Aloysius Unditu – Effendy Choirie has lost count of the T-shirts, baseball caps and food packages he has given away since he began campaigning for re-election to Indonesia's parliament.
"That's the only way to win votes," said Choirie, one of more than 11,000 candidates running for office in April 9 elections in the world's third-largest democracy. "I will have to spend billions of rupiah to keep my seat. I have to do whatever I can."
Choirie and the other candidates may spend enough to temper an economic slowdown in Indonesia as political parties lay out the equivalent of 1 percent of gross domestic product to seek support from 171 million voters. That's more than three times the comparable campaign expenditures in last year's US elections, about 0.3 percent of GDP.

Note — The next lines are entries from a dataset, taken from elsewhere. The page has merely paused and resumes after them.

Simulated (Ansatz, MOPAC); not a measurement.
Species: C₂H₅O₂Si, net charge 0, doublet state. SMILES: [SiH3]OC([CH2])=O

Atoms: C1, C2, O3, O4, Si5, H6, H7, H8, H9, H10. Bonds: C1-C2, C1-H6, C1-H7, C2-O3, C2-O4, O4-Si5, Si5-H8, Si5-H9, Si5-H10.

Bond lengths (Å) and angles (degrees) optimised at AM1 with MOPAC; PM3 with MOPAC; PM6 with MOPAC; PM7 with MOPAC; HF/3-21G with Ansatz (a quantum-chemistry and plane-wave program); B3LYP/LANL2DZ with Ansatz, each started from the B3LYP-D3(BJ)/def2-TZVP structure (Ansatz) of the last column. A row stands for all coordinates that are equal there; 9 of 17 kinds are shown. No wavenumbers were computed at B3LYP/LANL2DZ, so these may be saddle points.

"Spending on the elections will provide a much-needed cushion for consumer spending," said Eric Sugandi, an economist at Standard Chartered Bank in Jakarta. "Political parties that have been collecting funds over the last four years will be spending them directly on campaigns."
After former dictator Suharto was toppled in 1998, Indonesians across the archipelago's 18,000 islands have embraced democracy. This week's elections will see 38 parties vying for 692 seats in parliament: 560 in the lower house and 132 in the less powerful upper chamber.
Presidential vote
Presidential elections are set to follow in July, with opinion polls showing that incumbent Susilo Bambang Yudhoyono, 59, is likely to be returned. In 2004, the last time elections were held, Southeast Asia's biggest economy posted its fastest acceleration in growth in five years.
The Asian Development Bank last week forecast that Indonesia's $433 billion economy will grow by 3.6 percent in 2009, down from 6.1 percent last year. That's still better than the contractions the ADB is forecasting for neighboring Singapore, Malaysia and Thailand.
Indonesia is still a "major outperformer in the region," said Robert Prior-Wandesforde, an economist at HSBC Holdings Plc in Singapore, who expects GDP growth to rebound to 4.5 percent next year from 2.5 percent in 2009.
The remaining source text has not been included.